Although established statistical sources in Ireland do not capture data on this type of atypical work, in general estimates based on surveys conducted by private employment agencies suggest that temporary agency workers constitute approximately 2% of the active working population. This would equate to approximately 35,000 agency workers operating in both the private and public sectors. Agency work is a feature both in the public and private sector, with the preponderance of agency work in the public sector in health. Agency work has a legitimate and valuable role to play in the economy and is the option of choice for some people who benefit from the flexibility, personal freedom and income it provides. It also serves the business needs of employers in that this type of atypical working can be used to assist in managing the peaks and troughs encountered in the normal business cycle.

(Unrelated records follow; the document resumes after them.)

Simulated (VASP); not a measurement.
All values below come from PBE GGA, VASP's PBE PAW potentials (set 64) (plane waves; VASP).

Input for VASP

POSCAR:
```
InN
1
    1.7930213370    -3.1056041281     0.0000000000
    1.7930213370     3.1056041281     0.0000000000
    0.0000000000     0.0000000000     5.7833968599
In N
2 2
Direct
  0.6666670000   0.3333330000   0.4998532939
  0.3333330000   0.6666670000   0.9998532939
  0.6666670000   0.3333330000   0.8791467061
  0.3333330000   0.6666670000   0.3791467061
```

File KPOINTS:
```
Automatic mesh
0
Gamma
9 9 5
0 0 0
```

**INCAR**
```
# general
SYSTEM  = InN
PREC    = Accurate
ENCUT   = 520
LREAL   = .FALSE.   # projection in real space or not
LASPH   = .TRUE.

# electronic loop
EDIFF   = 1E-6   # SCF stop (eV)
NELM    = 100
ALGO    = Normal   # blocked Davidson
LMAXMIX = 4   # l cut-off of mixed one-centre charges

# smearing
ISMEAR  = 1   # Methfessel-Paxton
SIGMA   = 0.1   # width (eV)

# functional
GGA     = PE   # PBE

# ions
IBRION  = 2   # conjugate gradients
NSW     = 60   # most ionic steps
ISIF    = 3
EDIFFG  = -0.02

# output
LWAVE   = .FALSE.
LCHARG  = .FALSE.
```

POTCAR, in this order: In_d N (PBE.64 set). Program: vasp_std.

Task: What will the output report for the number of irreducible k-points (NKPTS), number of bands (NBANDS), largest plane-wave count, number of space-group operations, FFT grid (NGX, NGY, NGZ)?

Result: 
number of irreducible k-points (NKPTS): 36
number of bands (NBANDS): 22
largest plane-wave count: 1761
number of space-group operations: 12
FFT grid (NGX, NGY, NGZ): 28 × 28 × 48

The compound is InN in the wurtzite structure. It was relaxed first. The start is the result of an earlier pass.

The Bill does not propose a change to the employment status of agency workers, nor will their entitlements to existing employment rights, including the right to a safe working environment and the right to claim redress for unfair dismissal, be affected.

As is currently the case, the triangular employment relationship between the agency worker, the employment agency and the hirer undertaking will continue under the Bill such that the employment agency that pays the agency worker's wage is the employer. In the case of unfair dismissal however, it will continue, as in the past, that where an agency worker is dismissed by a user undertaking, he or she may bring a claim under the Unfair Dismissals Acts against the user undertaking which, in that instance, is deemed to be the employer.

The fair treatment that the enactment of this Bill will bring about for agency workers will confer on them a greater level of employment protection than that which currently obtains and provide a harmonised floor of entitlements. Understandably, there are concerns among employers, employer representative groups, user undertakings and employment agencies about the additional costs the legislation will impose in meeting the equal treatment entitlements of agency workers in the same way as applies to direct employees. I acknowledge this is challenging at a time businesses are facing serious challenges endeavouring to maintain and sustain a competitive cost base. It is for this reason I have sought in this Bill to achieve the necessary balance of fairness and equity for agency workers against the legitimate concerns of employment agencies and hirer undertakings. It is imperative that we maintain, to the greatest possible extent, labour market flexibility, which will act as an incentive for employers and user undertakings to continue to avail of the important flexibilities that agency work provides.

Since publication of the Bill in December 2011, and during its passage in the Dáil, I have taken the opportunity to bring forward a number of significant amendments to strengthen its intent in certain aspects to provide greater legal certainty for all stakeholders affected by it. I believe the legislation before this House represents an appropriately balanced approach to meeting fully the directive requirements and the concerns that stakeholders have expressed.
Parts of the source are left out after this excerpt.